The feeling of satisfactory fullness of spaghetti noodles one third overflowing over my mouth, the freshly cooked white rice stuffed greedily with the side dishes on the table, the big bite of a fat burger trying to hold everything between the buns, cheese, ketchup, lettuce, tomato, meat, pickles, and the delicate maneuver of creating the chemistry of taste in the barely moving food inside the mouth.

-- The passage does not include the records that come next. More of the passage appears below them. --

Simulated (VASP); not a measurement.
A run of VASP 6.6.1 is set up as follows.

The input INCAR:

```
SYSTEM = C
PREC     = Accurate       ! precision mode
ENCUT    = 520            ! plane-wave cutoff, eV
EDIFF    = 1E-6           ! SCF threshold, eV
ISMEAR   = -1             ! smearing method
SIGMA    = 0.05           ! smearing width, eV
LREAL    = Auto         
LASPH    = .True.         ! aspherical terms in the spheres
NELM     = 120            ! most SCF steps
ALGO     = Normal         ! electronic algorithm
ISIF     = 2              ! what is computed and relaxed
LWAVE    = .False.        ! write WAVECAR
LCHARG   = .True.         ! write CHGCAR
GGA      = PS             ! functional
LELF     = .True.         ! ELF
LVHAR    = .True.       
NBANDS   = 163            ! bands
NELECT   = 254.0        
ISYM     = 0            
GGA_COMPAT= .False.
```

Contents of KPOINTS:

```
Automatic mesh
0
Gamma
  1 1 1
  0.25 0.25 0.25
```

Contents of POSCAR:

I forgot this feeling after I became a pescatarian three years ago. The mystery of practicing yoga or aging, I don’t know which one contributed more, affected my eating habit somehow. I was a born meat eater. I really loved the fat ingrained hanger steak, heavily sauced deep-fried chicken wings, and the following course, the devilishly sweet dessert that swept the memory of the greasiness of main dish away. Then, one day after yoga, I was hungry and cooked hastily the good-looking skirt steak and ate the whole thing, and felt sick. I couldn’t get out of the bad experience for a week, started to refrain from meat, and felt better over time with my new pattern of diet. As my meat consumption strongly related to my sweet consumption, I ate fewer desserts, and somehow, I lost the taste that I was looking for before. They were not delicious anymore. Tasting meat when I cooked for my son became a little trouble for me. I became a thinker in front of a plate nibbling this and that, like the ladies I hadn’t liked before assuming them to be too picky. I became one. My taste bud transformed and I thought the carnivore world vanished over the horizon for me until now.
Adding a new physical activity 9 months ago changed my desire for certain foods once again. A couple of months ago, after my active class of Jeet Kune Do (JKD, the Bruce Lee’s Martial Art), I found my temptation to bite into the steak I prepared for my younger son. I didn’t, but certainly, something has shifted again. I am craving the feeling of the satisfying mouthful of food like a carnivore animal taking the first bite of its hunt. I found the ravenous desire for a full mouth in me somehow related to the vigorous activity in practicing attack and defense with men full of the artificially made wild animal energy ground. And I enjoy that. But my body seems to be confused with these two very different and similar activities. Very physical in both (for me, martial art training is less physical because I am at the beginner level). In yoga, the energy goes deep inside and radiate a little outward space by the inner energy expanding. In JKD, the energy directs outward to defend and protect myself with the skills deposited inside through the practice. I love both.
As much as I like making choices in food consumption based on the increase of my body awareness through yoga, I’d love to have a big bite of something, something really full that makes my mouth hardly move, the noodles, the steamy sticky rice, the deadly delicious burger, the hot dog with the well-grilled giant sausage inside, the chunk of soft meat flaked from the divinely cooked barbeque pork ribs with its greasy sweet and a little tangy sauce… Peter Luger, Katz’s Deli, Maggiano’s were the names that I had thought that I had left in my past but now have become my question for the future destination.
Maybe I’ll nibble, maybe I’ll show my face with two cheeks budging like a squirrel in the fall with a mouthful of life. Whatever it will be, fill the plate and see what happens!